In many of these venues, Flew explained in his own words that he was chiefly
persuaded to abandon atheism because of Aristotle's writings about God and due
to a number of arguments that are often associated with Intelligent Design. But
his brand of theism – or better yet, deism[7]
– was
not a variety that admitted special revelation, including either miracles or an
afterlife. While he acknowledged most of the traditional attributes for God, he
stopped short of affirming any divine involvement with humans.

Along the way, Flew made several very positive comments about Christianity, and
about Jesus, in particular. Jesus was a first rate moral philosopher, as well as
a preeminent charismatic personality, while Paul had a brilliant philosophical mind.
While rejecting miracles, Flew held that the resurrection is the best-attested miracle-claim
in history.[8]

It is against this background that we turn to the latest chapter in the ongoing
account of Antony Flew's pilgrimage from ardent atheism to deism. Further clarifying
his religious views, especially for those who might have thought that the initial
report was too hasty, or suspected incorrect reporting, or later backtracking on
Flew's part, the former atheistic philosopher has now elucidated his position.
In a new book that is due to be released before the end of the year, Flew chronicles
the entire story of his professional career, from atheism to deism, including more
specific reasons for his change. Along the way, several new aspects have been added.

Antony Flew's Influence

Signifying his change of view, the cover of Flew's new book cleverly reads,
"There Is No God," but the word "No" is scribbled out and the word "A" is handwritten
above it. Flew terms this work his "last will and testament," noting that the subtitle
"was not my own invention" (1).[9]
The contents are nothing short of a treasure trove of details from Flew's life,
including his family, education, publications, and interactions with many now world-famous
philosophers, not to mention the long-awaited reasons for his becoming a deist.

The volume begins with a preface written by Roy Varghese,[10]
followed by an introduction by Flew. Part 1, "My Denial of the Divine," contains
three chapters on Flew's previous atheism.

The book opens with a reverberating bang. Varghese's eighteen-page preface sets
the tone for much of the remainder of the text. He begins with the breaking news
in late 2004 of Antony Flew's newly-announced belief in God. Varghese then notes
that

the response to the AP story from Flew's fellow atheists
verged on hysteria. . . . Inane insults and juvenile caricatures were common in
the freethinking blogosphere. The same people who complained about the Inquisition
and witches being burned at the stake were now enjoying a little heresy hunting
of their own. The advocates of tolerance were not themselves very tolerant. And,
apparently, religious zealots don't have a monopoly on dogmatism, incivility, fanaticism,
and paranoia. (vii – viii)

Varghese ends by stating that, "Flew's position in the history of atheism transcends
anything that today's atheists have on offer" (viii).

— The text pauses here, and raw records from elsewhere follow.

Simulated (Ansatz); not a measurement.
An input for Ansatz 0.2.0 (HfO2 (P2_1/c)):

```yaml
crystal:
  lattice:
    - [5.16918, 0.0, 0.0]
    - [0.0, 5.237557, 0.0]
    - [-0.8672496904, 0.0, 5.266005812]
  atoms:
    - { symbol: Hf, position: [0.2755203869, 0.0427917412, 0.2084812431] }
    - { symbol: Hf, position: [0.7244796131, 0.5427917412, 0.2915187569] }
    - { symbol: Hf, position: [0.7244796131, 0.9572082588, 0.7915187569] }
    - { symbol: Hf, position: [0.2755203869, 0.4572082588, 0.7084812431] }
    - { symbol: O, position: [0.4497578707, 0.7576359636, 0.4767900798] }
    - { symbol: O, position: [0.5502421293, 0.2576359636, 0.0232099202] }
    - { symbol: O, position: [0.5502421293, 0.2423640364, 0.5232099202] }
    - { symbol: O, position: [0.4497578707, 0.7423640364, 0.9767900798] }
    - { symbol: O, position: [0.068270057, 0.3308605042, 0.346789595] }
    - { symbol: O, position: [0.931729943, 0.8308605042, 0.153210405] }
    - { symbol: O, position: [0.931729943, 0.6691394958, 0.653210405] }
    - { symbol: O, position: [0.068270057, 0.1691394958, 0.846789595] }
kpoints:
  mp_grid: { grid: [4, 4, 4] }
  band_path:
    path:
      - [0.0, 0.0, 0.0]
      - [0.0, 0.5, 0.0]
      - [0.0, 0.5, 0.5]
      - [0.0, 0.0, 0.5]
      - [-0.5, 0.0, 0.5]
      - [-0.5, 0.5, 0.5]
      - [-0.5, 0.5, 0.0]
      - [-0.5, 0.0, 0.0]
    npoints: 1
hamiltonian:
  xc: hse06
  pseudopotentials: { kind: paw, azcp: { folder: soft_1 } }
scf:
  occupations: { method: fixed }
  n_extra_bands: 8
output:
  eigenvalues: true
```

This last comment serves as an entree to two of the more interesting arguments
in the book. Considering Flew's impact in the history of modern atheism, Varghese
argues initially that, "within the last hundred years, no mainstream philosopher
has developed the kind of systematic, comprehensive, original, and influential exposition
of atheism that is to be found in Antony Flew's fifty years of antitheological
writings" (ix). He then considers the contributions to atheism produced by well-known
philosophers such as A. J. Ayer, Bertrand Russell, Jean-Paul Sartre, Albert Camus,
and Martin Heidegger. Varghese finds that none of these scholars "took the step
of developing book-length arguments to support their personal beliefs" (x).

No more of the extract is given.